The Result<Option<T>, E>
pattern however says that the producer has no idea if
it is at the end, unless it tries to parse more, which can obviously fail.
# Can I ignore errors?
Well, its complicated.
If you want to be safe, the answer is no. You gotta propagate the first error
you see. As the two issues I linked in the beginning show, you can never
assume that the producer is well behaved. It might just return the same parse
error over and over again till infinity, which is a super bad place to be in.
Or it might skip ahead to the next parsable item. Or it might behave like a
"fused" Iterator and return None
afterwards. You really can’t tell. And that
is the problem I wanted to highlight.
# Conclusion
Parsing is hard, errors will inevitably happen. How to deal with those depends on the use cases. In general, I do have some tips from experience:
- As a consumer, assume the worst and always propagate errors by default.
- If you want to be lenient, audit the producer code carefully to make sure it recovers or terminates after errors correctly.

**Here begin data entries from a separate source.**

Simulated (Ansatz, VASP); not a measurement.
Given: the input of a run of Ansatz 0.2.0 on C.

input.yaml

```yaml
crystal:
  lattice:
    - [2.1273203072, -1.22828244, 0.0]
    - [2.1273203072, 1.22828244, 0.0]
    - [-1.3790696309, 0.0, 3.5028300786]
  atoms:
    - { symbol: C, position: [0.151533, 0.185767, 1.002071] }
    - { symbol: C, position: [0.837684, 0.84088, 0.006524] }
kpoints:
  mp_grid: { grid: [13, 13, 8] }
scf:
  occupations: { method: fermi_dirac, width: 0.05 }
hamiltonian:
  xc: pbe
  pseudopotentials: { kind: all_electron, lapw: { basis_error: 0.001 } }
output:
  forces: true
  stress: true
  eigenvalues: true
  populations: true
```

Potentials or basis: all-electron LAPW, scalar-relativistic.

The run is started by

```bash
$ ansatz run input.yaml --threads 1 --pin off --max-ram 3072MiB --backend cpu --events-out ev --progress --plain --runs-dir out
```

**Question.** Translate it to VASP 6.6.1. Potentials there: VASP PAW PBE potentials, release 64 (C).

- Be mindful that any update can break these assumptions!
- If in doubt, error out.
- As a producer, make sure that your iterators always terminate no matter what.
- It might be good to have tests that just do
for _ in iter {}
or the equivalent forResult<Option<T>, E>
to check that iterators do not loop infinitely. - The above test is perfect for fuzzing btw ;-)
- Document the behavior of your iterators!
Well this is it. Which of these two pattern do you prefer? Do you agree with my assessment about which intentions these patterns express?